The company that made the payments did business with the Treasury Department while Hafer was in office, according to a grand jury indictment.

If convicted, the 72-year-old could face a maximum penalty of up to 10 years in prison.

The U.S. Attorney's Office said the interview with Hafer that led to her being charged is part of an ongoing, long-term investigation being conducted jointly by the FBI and the IRS into "pay-to-play" activities involving the Pennsylvania state government.

Prosecutors also charged Philadelphia-area businessman Richard Ireland with 79 counts, alleging he tried to bribe former Treasurer Rob McCord with over $500,000 in secret campaign contributions between 2009 and 2014, according to The Associated Press.

McCord, a Democrat, took office in 2009 and resigned last year before pleading guilty to attempted extortion involving campaign contributions to his failed gubernatorial campaign in 2014. AP reports.

A grand jury indicted Hafer Wednesday in Harrisburg. According to the news release, she is charged with two counts of making false statements to federal agents.

Hafer, who began her political career as a Republican but switched to the Democratic Party, served two terms as the state's elected treasurer from 1997 to 2005, and prior to that she served two terms as state auditor general from 1989 to 1997, the release states. The indictment alleges that during a May 9, 2016, meeting with investigators, Hafer concealed a financial relationship she had with a business person identified in the indictment only as "Person #1."

The contract: Investigators showed Hafer a signed contract between her consulting firm, Hafer & Asociates, LLC, and Person #1's company, but Hafer denied receiving payment on the contract, the release states. The indictment alleges Hafer started the consulting firm after leaving office and advertised the firm as one that "capitalize(d) on her experience in the government and financial areas."

Hafer did receive payment, the indictment states, beginning within weeks of her leaving office as state treasurer in February 2005, in monthly amounts of $41,667 over the course of a year, totaling $500,000, which was the amount outlined in the contract.

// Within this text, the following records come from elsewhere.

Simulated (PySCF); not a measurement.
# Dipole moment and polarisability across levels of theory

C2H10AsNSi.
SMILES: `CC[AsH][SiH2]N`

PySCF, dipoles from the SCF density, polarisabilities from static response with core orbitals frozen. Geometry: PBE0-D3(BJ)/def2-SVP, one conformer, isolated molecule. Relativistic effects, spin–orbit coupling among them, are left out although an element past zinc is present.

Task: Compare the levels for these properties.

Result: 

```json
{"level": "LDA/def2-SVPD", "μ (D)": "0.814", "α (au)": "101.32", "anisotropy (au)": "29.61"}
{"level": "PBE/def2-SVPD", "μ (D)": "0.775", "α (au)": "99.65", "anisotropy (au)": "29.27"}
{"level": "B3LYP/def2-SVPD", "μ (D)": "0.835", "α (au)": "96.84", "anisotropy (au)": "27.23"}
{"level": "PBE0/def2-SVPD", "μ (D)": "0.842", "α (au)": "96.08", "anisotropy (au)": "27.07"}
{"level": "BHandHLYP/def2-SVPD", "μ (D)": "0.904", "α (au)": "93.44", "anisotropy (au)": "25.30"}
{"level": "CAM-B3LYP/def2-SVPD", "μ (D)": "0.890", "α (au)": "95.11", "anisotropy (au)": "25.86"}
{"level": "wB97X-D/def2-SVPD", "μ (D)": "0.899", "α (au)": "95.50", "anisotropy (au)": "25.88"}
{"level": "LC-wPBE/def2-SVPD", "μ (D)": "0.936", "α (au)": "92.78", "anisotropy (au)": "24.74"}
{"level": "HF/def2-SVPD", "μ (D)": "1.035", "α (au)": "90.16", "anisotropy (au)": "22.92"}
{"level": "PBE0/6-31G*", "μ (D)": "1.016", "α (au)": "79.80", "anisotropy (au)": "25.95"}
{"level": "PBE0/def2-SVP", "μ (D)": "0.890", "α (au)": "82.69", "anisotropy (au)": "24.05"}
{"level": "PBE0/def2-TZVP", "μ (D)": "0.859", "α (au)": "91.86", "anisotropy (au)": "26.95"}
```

According to the indictment, Person #1 had financial relationships with multiple businesses, including fee-sharing arrangements with entities that provided asset management services to the state Treasury Department while Hafer was in office. The investigation found that payments began before the contracts were signed, the news release said.

The indictment alleges Person #1 caused a company he or she was associated with to make the above-listed payments to Hafer's firm in the first year she was in business, and that Person #1 caused an additional $175,000 to be paid to her firm between 2006 and 2007.

The agreement was that Person #1 and his or her companies would make the payments to Hafer's firm, but the deal was not contingent upon the firm "achieving any particular result," the indictment said.

The investigation: Hafer told investigators she did not know the person who signed the agreement on behalf of the company associated with Person #1, and that Hafer and Associates, LLC had four staffers, earned $100,000 to $200,000 annually and the business closed in 2008. The investigation revealed, however, that the $500,000 paid to Hafer and Associates in 2005 accounted for 73 percent of the company's total revenue that year. The investigation also uncovered the subsequent payment of $175,000 during 2006 and 2007, the indictment said.

The joint FBI-IRS investigation, which also includes the U.S. Department of Treasury, began in May 2016 and targeted mail fraud, honest wire service fraud, money laundering and conspiracy to commit the listed offenses by persons and entities who did business with the Pennsylvania State Treasury, the indictment said.

U.S. Attorney's Office public information officer Dawn Mayko said she could not comment any further either on the Hafer indictment or the FBI-IRS investigation into state corruption.